Rumpus in the hallway. Vinnie dashes into my office, tablet in hand and trailing paper napkins. “Sy! Sy! I figured it out!”
“Great! What did you figure out?”
“You know they talk about light and radio being electromagnetic waves, but I got to wondering. Radio antennas don’t got magnets so where does the magnetic part come in?”
“19th-Century physicists struggled with that question until Maxwell published his famous equations. What’s your answer?”
“Well, you know me — I don’t do equations, I do pictures. I saw a TV program about electricity. Some Danish scientist named Hans Christian Anderson—”
“Ørsted.”
“Whoever. Anyway, he found that magnetism happens when an electric current starts or stops. That’s what gave me my idea. We got electrons, right, but no magnetrons, right?”
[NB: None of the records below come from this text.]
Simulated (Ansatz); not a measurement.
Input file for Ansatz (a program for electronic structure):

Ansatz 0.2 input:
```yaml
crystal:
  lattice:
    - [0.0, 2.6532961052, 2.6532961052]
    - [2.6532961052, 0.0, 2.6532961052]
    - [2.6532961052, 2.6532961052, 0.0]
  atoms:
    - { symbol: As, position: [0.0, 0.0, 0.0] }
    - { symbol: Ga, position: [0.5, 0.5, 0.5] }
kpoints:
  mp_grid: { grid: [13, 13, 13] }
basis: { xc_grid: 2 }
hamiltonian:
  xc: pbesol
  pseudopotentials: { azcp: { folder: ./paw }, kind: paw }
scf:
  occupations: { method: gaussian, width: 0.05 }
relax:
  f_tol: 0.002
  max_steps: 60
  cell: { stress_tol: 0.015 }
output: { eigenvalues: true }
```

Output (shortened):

“Mmm, your microwave oven has a vacuum tube called a magnetron in it.”
“C’mon, Sy, you know what I mean. We got no whatchacallit, ‘fundamental particle’ of magnetism like we got with electrons and electricity.”
“I’ll give you that. Physicists have searched hard for evidence of magnetic monopoles — no successes so far. So why’s that important to you?”
“It told me that the magnetism stuff has to come from what electrons do. And that’s when I came up with this drawing.” <He shoves a paper napkin at me.> “See, the three balls are electrons and they’re all negative-negative pushing against each other only I’m just paying attention to what the red one’s doing to the other two. Got that?”
“Sure. The arrow means the red electron is traveling upward?”
“Yeah. Now what’s that moving gonna do to the other two?”
“Well, the red’s getting closer to the yellow. That increases the repulsive force yellow feels so it’ll move upward to stay away.”
“Uh-huh. And the force on blue gets less so that one’s free to move upward, too. Now pretend that the red one starts moving downward.”
“Everything goes the other way, of course. Where does the magnetism come in?”
“Well, that was the puzzle. Here’s a drawing I copied from some book. The magnetic field is those B arrows and there’s three electrons moving in the same flat space in different directions. The red one’s moving along the field and stays that way. The blue one’s moving slanty across the field and gets pushed upwards. The green one’s going at right angles to B and gets bent way up. I’m looking and looking — how come the field forces them to move up?”
“Good question. To answer it those 19th Century physicists developed vector analysis—”

Electric (E) field is red
Magnetic (B) field is blue
(Image by Loo Kang Wee and Fu-Kwun Hwang from Wikimedia Commons)
“Don’t give me equations, Sy, I do pictures. Anyway, I figured it out, and I did it from a movie I got on my tablet here. It’s a light wave, see, so it’s got both an electric field and a magnetic field and they’re all sync’ed up together.”
“I see that.”
“What the book’s picture skipped was, where does the B-field come from? That’s what I figured out. Actually, I started with where the the light wave came from.”
“Which is…?”
“Way back there into the page, some electron is going up and down, and that creates the electric field whose job is to make other electrons go up and down like in my first picture, right?”
“OK, and …?”
“Then I thought about some other electron coming in to meet the wave. If it comes in crosswise, its path is gonna get bent upward by the E-field. That’s what the blue and green electrons did. So what I think is, the magnetic effect is really from the E-field acting on moving electrons.”
“Nice try, but it doesn’t explain a couple of things. For instance, there’s the difference between the green and blue paths. Why does the amount of deflection depend on the angle between the B direction and the incoming path?”
“Dunno. What’s the other thing?”
“Experiment shows that the faster the electron moves, the greater the magnetic deflection. Does your theory account for that?”
“Uhh … my idea says less deflection.”
“Sorry, another beautiful theory stumbles on ugly facts.”